In the darkened offices of a tech startup, a handful of computer engineers sift through a mountain of intelligence data that would normally be the work of a small army of Indian security agents. "We use artificial intelligence (AI) to look for patterns in the past to predict future behavior," Tarun Wig said as he explained why he hoped his company Innefu can do more business with India's government. "Cyber-warfare isn't a movie, it's happening right now... We lost out on the industrial revolution; we lost out on the defense revolution, let's not lose out in the cyber revolution."
While other countries have long relied on AI to gather intelligence, India, sometimes seemingly addicted to paperwork, has continued to use agents to eyeball reams of data gathered over the years. It is a process that sucks up time and can often miss crucial information. India has been in three wars with its neighbors since independence and the target of numerous cross-border attacks, including in 2008 when Pakistan-based extremists killed more than 160 people in Mumbai. Now the threat from cyberattacks is growing and its vulnerability has been exposed.
Some 22,000 pages of data related to submarines that a French government-owned company was building for the Indian navy was leaked to the media last year. Innefu got a foot in the lucrative business of government contracts after resolving a thorny test case for a law enforcement agency that wanted to determine the background to an incident along one of India's borders. The agency handed over two CDs with about 1,500 intelligence documents, including social media snippets, such as posts on planned protests.

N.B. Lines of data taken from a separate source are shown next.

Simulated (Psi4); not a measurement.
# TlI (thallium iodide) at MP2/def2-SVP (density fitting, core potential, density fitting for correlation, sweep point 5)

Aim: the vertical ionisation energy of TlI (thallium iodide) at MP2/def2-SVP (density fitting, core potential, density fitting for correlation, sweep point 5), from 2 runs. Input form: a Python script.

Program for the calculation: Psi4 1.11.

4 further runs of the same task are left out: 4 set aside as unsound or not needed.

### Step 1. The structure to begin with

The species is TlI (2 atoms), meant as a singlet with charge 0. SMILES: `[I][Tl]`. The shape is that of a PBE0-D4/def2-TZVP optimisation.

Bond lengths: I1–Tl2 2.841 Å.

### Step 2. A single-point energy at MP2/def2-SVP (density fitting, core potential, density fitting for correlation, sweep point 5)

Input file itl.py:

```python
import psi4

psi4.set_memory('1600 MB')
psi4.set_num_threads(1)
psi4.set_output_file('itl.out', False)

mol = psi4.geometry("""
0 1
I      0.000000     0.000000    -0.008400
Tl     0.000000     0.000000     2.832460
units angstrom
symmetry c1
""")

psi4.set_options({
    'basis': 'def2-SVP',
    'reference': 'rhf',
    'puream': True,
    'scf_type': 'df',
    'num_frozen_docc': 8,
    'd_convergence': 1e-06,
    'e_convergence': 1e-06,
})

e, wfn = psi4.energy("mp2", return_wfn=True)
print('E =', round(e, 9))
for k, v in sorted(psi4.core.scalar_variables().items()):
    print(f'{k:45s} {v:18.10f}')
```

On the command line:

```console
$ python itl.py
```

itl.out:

Innefu had to train the machine to read the agency's language, including abbreviations, and then began extracting information on what happened, who were the main players and how they interacted with each other. Its newest offering Prophecy is modelled on products made by Palantir Technologies, a private security firm whose founders include Paypal co-founder Peter Thiel and whose clientele include the CIA and FBI.
"Prophecy is like an octopus with multiple tentacles that pulls data from multiple places," Wig, the co-founder of Abhishek Sharma said. While the use of AI is commonplace elsewhere in Asia, it is still in its infancy in India.